The biggest issue is, say you have a 20GB file that every night has 100KB appended to it. Or 100KB within it updated. You know, a fairly typical database file. And you are keeping 30 incremental copies...

With the hard links, this requires 600GB of storage.

Using rdiff-backup or ZFS snapshots, you end up using more like 20.03GB for the same dataset. Or a space savings of 97%.

Disc space is cheap, but it's not that cheap when you're talking about 5 TB versus 150TB...

As far as LVM snapshots go, you have to know beforehand how much space one of these snapshots is going to require, or you have to overcommit and make the snapshot volume larger than you ever expect it to reach, or you have to set up the snapshots to automatically extend when they run short (but not out) of space.

As far as overallocating, I'm looking at having a thousand backup copies on one of our larger systems. Over-allocating by even just 1GB results in a wasted terabyte right there. And I probably can't guess that close to right. Or I have to snapshot the whole backup file-system, and count on each snapshot being rather large, but also that if I move a backup from one host to another, it's still going to have all of that data reserved (probably through the old snapshot copies) for the next year.

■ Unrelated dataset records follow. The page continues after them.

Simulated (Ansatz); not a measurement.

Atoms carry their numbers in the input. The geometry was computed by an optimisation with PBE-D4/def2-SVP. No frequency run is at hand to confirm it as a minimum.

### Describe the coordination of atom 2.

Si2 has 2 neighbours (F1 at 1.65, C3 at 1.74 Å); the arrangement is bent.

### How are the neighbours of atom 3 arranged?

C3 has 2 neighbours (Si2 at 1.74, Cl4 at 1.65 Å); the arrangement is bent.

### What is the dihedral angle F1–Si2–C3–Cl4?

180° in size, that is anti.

Oh, and if you have 30 snapshots of a piece of data and it changes, you have to write and keep 30 copies of that changed volume (one for each snapshot), or you have to have rolling snapshots (one snapshot snapshotting another snapshot, can you do that) and then only be able to trim off the ends, so no trimming from the middle -- you need rolling snapshots for each backup type).

If you have had good luck with setting up and managing 1,000 LVM based snapshots, I'd love to hear about it. However, it seems like it would be a maintenance and performance nightmare. I've toyed with trying it out, since I think LVM snapshots are more robust than ZFS or btrfs are right now, but I just haven't gotten up the urge to try it.

So, the mechanism I wrote about is similar in ideas to many of these, but I believe it's dramatically simpler than LVM snapshots while saving more space than hard links.

The target I'm shooting for is like ZFS snapshots. They automatically manage their space, so you don't have to guess at how much space is going to be used by a snapshot, and it gets allocated out of the main file-system. This is because as blocks are written, they are copied elsewhere (copy on write). And you can create many "light weight" sub-file-systems within the ZFS file-system.

So, I'd create a "backups" ZFS, and then within that make one file-system for each system. For each of those, every night I would take a snapshot. I would delete the snapshots as time went on such that I ended up keeping monthly interval snapshots beyond 6 weeks, and weekly beyond 14 days.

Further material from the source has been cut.